Steve Beckles-Ebusua, known as the ‘Speaker with the Orange Tie’, inspired many of our English and Maths students this March with his energetic and confidence-boosting motivational talk.
Steve started the talk by requesting a volunteer. When a brave student from the audience volunteered to get up on stage, they were congratulated and given a prize. This was to highlight to students that getting up and doing gets you a result – in this case, a free orange pen! Students were reminded that you can talk about doing things but it is the act of getting up and doing that makes the difference. They were encouraged to adopt this mindset when completing coursework and working towards their future career goals.

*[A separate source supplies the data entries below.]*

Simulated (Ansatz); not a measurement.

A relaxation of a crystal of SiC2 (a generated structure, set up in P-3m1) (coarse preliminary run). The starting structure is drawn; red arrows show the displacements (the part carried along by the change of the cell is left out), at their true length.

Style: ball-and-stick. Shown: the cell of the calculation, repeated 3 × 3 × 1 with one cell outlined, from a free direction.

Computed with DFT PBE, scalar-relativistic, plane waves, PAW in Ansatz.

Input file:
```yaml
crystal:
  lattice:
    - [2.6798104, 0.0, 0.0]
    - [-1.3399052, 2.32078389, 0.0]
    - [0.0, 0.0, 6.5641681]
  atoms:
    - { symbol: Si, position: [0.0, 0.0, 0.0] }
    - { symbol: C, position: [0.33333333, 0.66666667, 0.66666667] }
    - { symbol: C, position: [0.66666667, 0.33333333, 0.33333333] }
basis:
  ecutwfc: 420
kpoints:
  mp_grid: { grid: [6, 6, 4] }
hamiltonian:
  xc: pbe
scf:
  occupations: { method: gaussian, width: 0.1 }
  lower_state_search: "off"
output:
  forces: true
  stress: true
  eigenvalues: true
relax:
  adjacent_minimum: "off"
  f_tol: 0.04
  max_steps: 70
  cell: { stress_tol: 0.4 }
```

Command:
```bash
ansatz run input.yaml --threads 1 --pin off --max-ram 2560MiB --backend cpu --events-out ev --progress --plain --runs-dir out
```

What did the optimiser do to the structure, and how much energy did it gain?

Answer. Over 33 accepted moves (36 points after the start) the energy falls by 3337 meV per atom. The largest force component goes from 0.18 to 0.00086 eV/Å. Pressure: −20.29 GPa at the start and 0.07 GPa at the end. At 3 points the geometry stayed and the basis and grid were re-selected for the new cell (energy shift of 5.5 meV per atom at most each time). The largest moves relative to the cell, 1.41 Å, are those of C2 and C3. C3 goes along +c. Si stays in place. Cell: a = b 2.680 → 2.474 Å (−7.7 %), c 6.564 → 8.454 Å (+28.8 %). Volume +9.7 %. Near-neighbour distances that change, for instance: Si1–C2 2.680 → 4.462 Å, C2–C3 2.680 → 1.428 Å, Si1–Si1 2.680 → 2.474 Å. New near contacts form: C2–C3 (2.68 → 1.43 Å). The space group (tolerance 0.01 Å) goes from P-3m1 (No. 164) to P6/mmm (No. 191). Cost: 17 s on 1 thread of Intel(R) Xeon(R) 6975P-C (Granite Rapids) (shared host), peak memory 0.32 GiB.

Throughout the talk, students were challenged to think about the way they view tasks and challenges by exploring how the brain works, how hormones and chemicals affect the way we feel, and how we learn to perceive the world. To help students get the most out of their education, Steve encouraged them to keep asking questions when they don’t understand and to believe in themselves. They were reminded of how it feels to complete a goal and to focus on this feeling rather than focus on the difficulties of the task at hand.
Student Rosemary Wati said “The talk was really cool and encouraging. He taught us a lot about our brain and how we think. He taught us to be more confident and motivated.”
Student Bal Gurung said: “It was really entertaining and interactive. I felt tired and down when I woke up this morning but after the talk I felt happy – it made my day!”
The talk was organised by Head of English and Maths, Tyra Bashir, who wanted to help students become motivated and adopt an enthused approach to education.
Tyra Bashir (Left) with Steve Beckles-Ebusua (Right)
Topics covered in the talk included:
• The importance of a growth mindset
• Motivation strategies and tips
• Life guidance and employability
• Progressing and being successful in life
• Goals and ambitions through the way we think
Student Cameron Boyd said: “Steve taught us to adapt to be comfortable in uncomfortable situations which is a skill we’ll need in the future. I feel like I’m going to change the way I think about things. Instead of thinking about just trying to pass Maths I can think about how it will benefit me in my future career as an officer in the Army.”
Student Josh Cavanagh said: “The talk was quirky and a new way of getting us to feel more confident. It made me believe in myself and opened my eyes to a new way of seeing things. I feel I can now ‘do’ instead of just thinking.”